A box of doughnuts says it's from the National Enquirer.

Interesting, the contrast between two beautifully toned photographs, the great Roy de Carava yesterday (I love the way that "...and Elvin" gets your attention on that blurred, hunched shape in the background), and this. Each is so distinctively of its time.

Is there a technical reason for that "nineteenth century" look? I don't mean the sepia toning, I mean the distinctive richness of the dark tones, and the delicacy of the light tones -- they're so rarely just grey, those old photographs. It's as if they lived under a different sun, in those days...

It's an OK photo, but the colors need a little more "pop".

Is there a technical reason for that "nineteenth century" look?

The nineteenth century negatives that I have seen are pretty darn dense with plenty of shadow detail.

Also the printing out paper they used has a self masking property where the shadow areas in the print get less sensitive as they get darker.

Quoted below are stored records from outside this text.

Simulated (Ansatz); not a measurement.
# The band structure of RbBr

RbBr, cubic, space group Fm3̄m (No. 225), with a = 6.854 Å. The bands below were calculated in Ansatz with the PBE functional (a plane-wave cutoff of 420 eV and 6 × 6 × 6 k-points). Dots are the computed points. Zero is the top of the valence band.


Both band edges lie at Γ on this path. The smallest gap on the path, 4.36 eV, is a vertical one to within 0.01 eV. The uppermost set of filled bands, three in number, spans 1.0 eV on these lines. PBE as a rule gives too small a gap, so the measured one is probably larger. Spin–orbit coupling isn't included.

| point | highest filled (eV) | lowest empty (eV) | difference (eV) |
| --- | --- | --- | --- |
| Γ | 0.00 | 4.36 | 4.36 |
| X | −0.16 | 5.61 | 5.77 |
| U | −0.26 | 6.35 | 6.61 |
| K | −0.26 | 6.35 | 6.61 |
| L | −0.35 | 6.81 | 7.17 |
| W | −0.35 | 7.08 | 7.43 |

Combine the two qualities and you have a system where if you over expose the negative then overexpose the print until you get some highlight detail, everything works and you get those creamy highlights and rich detailed dark tones that never quite get to black


Hugh & Mike C. I believe the film plates back then were only blue and green sensitive with probably some ultra violet light sensitivity thrown in and pyro developer may have been used.
Also lenses had a little more internal flair giving you that creamy look. If it were a cloudy day that would also help the look.
This photo is a classic beauty, all the elements work. Notice the clenched hand, probably not sure what was going on.